In their Feb. 2 Readers’ Forum letter, Nuclear energy can lead to economic opportunities, former EPA administrator Christine Todd Whitman and Homestead Mayor Steve Bateman missed another economic upside to nuclear power: Nothing makes new jobs like a nuclear accident. As Fukushima, Japan, continues its uncontrolled radiation release, the prefecture has become a “hot” travel destination for scientists and curious visitors who roam the streets with Geiger counters, posting to their Facebook pages the latest radioactive cesium levels detected in sidewalk cracks.
New jobs abound for laborers who scrape and bag the radioactive topsoil in school playgrounds. Hotels are filled with government scientists and nuclear technicians puzzling over failed nuclear containment.
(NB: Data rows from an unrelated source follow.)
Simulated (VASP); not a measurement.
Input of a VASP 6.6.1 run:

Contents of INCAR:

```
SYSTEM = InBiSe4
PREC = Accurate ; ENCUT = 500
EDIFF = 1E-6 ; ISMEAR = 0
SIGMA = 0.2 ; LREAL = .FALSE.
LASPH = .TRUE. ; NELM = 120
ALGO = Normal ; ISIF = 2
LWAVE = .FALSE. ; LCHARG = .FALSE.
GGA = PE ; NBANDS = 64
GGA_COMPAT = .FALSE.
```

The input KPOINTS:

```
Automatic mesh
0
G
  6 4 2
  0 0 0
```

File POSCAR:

In my recent tour of the Turkey Point nuclear facility, I saw excellent protection against windstorms but less-than-convincing protection from storm-driven seas (by the way, Hurricane Andrew’s peak surge missed Turkey Point.
Last time I checked, energy conservation makes more jobs per dollar than nuclear power, and more watts per dollar than nuclear power. Ditto for solar. So what’s this talk about job creation from nuclear-power generation upwind of two million people, between two national parks, in a hurricane-scoured coastal wetland slated to be inundated by sea-level rise?